The pending merger of Compaq Computer Corp. and Hewlett-Packard Co. is expected to face intense scrutiny here and in Europe and involve an examination of the competitive effect on product lines ranging from desktops to high-end servers, legal experts said today.
"It's too big of a merger for them [the Justice Department] to simply give it an automatic pass," said Robert Litan, a former deputy assistant attorney general in the U.S. Department of Justice's antitrust division who is now at Brookings Institution in Washington. "They are going to have to take a deeper look at this."
The main issue in the U.S. and in Europe, said Litan and other legal experts, will be deciding how to slice and dice servers by market -- Intel-based vs. Unix-based servers or low-end vs. high-end servers -- and then determining whether the merger creates a dominance in any of these markets.
"The key test is a test of dominance -- whether or not a deal creates a dominant position," said Amelia Torres, a spokeswoman for the European Commission in Brussels. Because of the size of the merger, it faces automatic EC review under its guidelines.
But dominance isn't easily defined, because there is no percentage share that automatically triggers alarms.
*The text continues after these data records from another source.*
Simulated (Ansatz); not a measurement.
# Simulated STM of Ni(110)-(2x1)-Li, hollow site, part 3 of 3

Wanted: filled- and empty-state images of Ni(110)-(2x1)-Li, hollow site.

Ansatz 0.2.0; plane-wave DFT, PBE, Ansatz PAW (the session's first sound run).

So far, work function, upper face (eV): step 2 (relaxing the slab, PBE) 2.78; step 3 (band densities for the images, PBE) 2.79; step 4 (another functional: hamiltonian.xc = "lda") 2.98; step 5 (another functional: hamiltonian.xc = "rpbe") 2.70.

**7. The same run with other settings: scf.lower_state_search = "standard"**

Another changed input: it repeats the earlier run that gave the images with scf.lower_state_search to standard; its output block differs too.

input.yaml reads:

"There is no threshold," said Torres. "It depends on the sectors; it depends on the competitive structure of the market."
In Western Europe, a combined HP/Compaq would give the new company 24 percent of the PC market as measured by units, followed by Fujitsu Siemens at 11 percent, according to IDC analysts in London. In the Intel-based server market, the merged firms would have 52 percent of the European market by revenue, with IBM the next largest, at 16 percent. In non-Intel servers, including mainframes, IBM has 30 percent, and HP/Compaq would have 29 percent.
One of two agencies will review the merger in the U.S.: the Justice Department or the Federal Trade Commission, and U.S. officials could raise issues with specific markets.
"Once a firm operates in multiple markets, the government can challenge a merger in one market or in any group of markets that it wants," said Herb Hovenkamp, an antitrust expert who works as a law professor at the University of Iowa in Iowa City. "And it frequently approves a merger, but only on the condition that the firms divest some part of their business."
Some end users in Europe, however, say a combined HP and Compaq will put competitive pressure on IBM.
"The European authorities have no power to refuse it," said Michel Eechout, executive director of technology at Delhaize Group in Brussels, an international food retail group that owns Food Lion in the U.S. He believes the merger will reduce cost "because the economies of scale will be bigger."
But Eechout said the merger could hurt service. "Service is not something you can improve by increasing the size," he said.
The merger "will make them a better competitor to IBM, which could have some impact on both products and price," said Francois Dumas, director of IT infrastructure and planning at market research firm ACNielsen Corp. in Amsterdam.